The 10 chiefs were part of an independence movement in what was then German Samoa, and in 1909, the German governor exiled them to Saipan, which was also under German control.

Scott Russell, from the Northern Marianas Humanities Council, told Radio New Zealand's Dateline Pacific that little is known about the Samoan community on Saipan, and he's working to change that.

“It involved 10 chiefs from what is now independent Samoa and they had been involved in a movement that had been banned by the German administration,” Russell said.

“As a result, the German government decided they needed to be put in chiefly exile –and because Saipan was also a German colony at the time, that was the island that was selected.”

DATELINE PACIFIC: So they were exiled there for how long?

“I'm not sure exactly how long it would have lasted but World War I intervened and of course German Samoa became New Zealand territory and the Northern Marianas was taken over by the Japanese.

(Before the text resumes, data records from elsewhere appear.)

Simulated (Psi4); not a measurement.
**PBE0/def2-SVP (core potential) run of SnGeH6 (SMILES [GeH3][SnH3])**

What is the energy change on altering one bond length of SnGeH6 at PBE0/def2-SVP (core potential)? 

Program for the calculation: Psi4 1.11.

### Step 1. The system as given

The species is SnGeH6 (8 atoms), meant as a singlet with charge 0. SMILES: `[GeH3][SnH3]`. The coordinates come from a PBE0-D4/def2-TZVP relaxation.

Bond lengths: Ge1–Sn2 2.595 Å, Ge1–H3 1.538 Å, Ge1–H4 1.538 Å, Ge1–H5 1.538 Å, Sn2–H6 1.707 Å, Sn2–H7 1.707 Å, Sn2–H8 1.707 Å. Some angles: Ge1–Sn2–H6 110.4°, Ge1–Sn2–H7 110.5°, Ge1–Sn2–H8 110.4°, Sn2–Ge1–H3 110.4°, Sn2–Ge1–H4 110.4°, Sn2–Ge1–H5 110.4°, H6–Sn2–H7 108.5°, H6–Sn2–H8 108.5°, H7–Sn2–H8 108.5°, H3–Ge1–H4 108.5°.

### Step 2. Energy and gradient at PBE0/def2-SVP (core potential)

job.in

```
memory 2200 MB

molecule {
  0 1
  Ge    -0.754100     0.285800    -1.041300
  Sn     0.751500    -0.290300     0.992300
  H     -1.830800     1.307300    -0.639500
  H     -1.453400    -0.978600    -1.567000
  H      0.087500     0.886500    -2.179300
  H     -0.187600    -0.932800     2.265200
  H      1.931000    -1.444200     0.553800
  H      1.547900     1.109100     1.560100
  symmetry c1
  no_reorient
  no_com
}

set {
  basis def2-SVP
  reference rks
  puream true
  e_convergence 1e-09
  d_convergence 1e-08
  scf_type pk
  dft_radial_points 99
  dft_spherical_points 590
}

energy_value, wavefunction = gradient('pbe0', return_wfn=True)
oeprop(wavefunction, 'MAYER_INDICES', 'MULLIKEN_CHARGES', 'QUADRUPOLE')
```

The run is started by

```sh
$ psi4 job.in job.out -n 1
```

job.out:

“And so when the Japanese navy came in, they were petitioned by senior chief Lauaki to be repatriated home, and finally in August of 1915, arrangements were made to repatriate the surviving chiefs.

“They were here from 1909 until 1915, so about six years, slightly over six years.

DATELINE PACIFIC: What did they do while on Saipan?

“They lived a pretty typical Samoan life, they were given land just north of the main settlement along the beach, and they built 10 Samoan style houses and they also had another one built for their pastor, so they had their own church.

“There were 72 people altogether in the community, it was the 10 chiefs plus their immediate family and a few servants.

DATELINE PACIFIC: And so you have embarked on a project to conserve the memory of this Saipan exile– what did this involve?

“It's a bit of history that people know just barely, if you look through our history books, there are a few references to the fact that there were a group of exile Samoan chiefs here – but pretty much that was all the information that anybody had.

“About 17 or 18 years ago I was doing some research in papers of an American naval officer and I came across a typed script which was a translated account of the youngest chief who was exiled here.

“And he, rather than being sent back to Samoa, decided he wanted to go to Guam and so he made his own arrangements and took off in a Samoan style paddling canoe one day and he paddled his way to Guam.

“He had spent his time on Saipan learning to speak German with the idea that he could get a job with the German colonial government when he eventually went back to Samoa.

“But then, when the war intervened, he realised that his time learning German had been a waste, and he decided he was going to learn English – and he was given a job in the navy printing office and he was there from 1915 to 1919.

“The off-spin of this project is to put together a booklet that combines historical accounts with the remembered oral historical information, so we are working on that now with some colleagues in independent Samoa.

“We are hoping to have something maybe within a year because we have pretty much gotten the German colonial records of the exiles, we are now looking into the British and Japanese side of things.

“Unfortunately they were just north of an area that became a naval sea plane base for the Japanese and then by the US military, so any physical traces of their village were long since eradicated.”